Esfia, Aug. 20.—The fact that the cholera was raging in Egypt, that in the ordinary course of events it was certain to visit Syria, that even if it did not, the months of July, August, and September are disagreeably hot at Haifa, determined me to make the experiment of camping out on the highest point of Carmel, and I am at this moment sitting under a Bedouin tent, arranged after a fashion of my own, at an altitude of eighteen hundred feet above the level of the sea, upon which I look down in two opposite directions.
On the northwest, distant six miles, curves the Bay of Acre, with the town itself glistening white in the distance; and on the southwest, distant seven miles, the Mediterranean breaks upon the beach that bounds the plain of Sharon, and with a good glass I can make out the outlines of the ruins of the old port of Cæsarea. Southward are the confused hills known as the mountains of Samaria; beyond them, in the blue haze, I can indistinctly see the highlands of Gilead; while nearer still, Mount Gilboa, Mount Tabor, the Nazareth range, with a house or two of that town visible, and Mount Hermon, rising behind the high ranges of northern Galilee, are all comprised in a prospect unrivalled in its panoramic extent and in the interest attached to the localities upon which the eye rests in every direction. I was some time picking out just the spot on which to camp, so many advantageous sites suggested themselves, but the paramount necessity of being near a village for security and supplies, and, above all, near a good spring, decided me in favour of my present location; and as the conditions under which I have brought a large party up to the top of this somewhat inaccessible mountain and planted them upon it are novel, I venture to think that an account of our experience may prove interesting.
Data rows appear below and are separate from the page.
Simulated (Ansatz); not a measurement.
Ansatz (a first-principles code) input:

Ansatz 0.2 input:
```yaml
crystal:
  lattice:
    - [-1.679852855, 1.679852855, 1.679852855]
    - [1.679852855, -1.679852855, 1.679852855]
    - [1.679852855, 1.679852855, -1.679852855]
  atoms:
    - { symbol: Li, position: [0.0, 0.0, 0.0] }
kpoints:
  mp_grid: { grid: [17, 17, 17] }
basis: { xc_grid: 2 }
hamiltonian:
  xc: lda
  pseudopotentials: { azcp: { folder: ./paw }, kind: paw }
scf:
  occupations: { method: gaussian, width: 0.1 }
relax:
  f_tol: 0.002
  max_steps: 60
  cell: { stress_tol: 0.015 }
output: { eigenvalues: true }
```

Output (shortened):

In the first place, the village itself was out of the question, partly because Arab houses, as a rule, do not consist of more than one room, and even when one has turned out their human inhabitants, it still remains tenanted by so many others of a carnivorous character, though minute in size, that existence becomes a burden; and partly because they are pervaded with a singular odour of burnt manure, which the natives use as fuel for the ovens in which they bake their bread, and which is too pungent to be agreeable to unsophisticated nostrils. After inhaling it for a month I have got rather to like it than otherwise.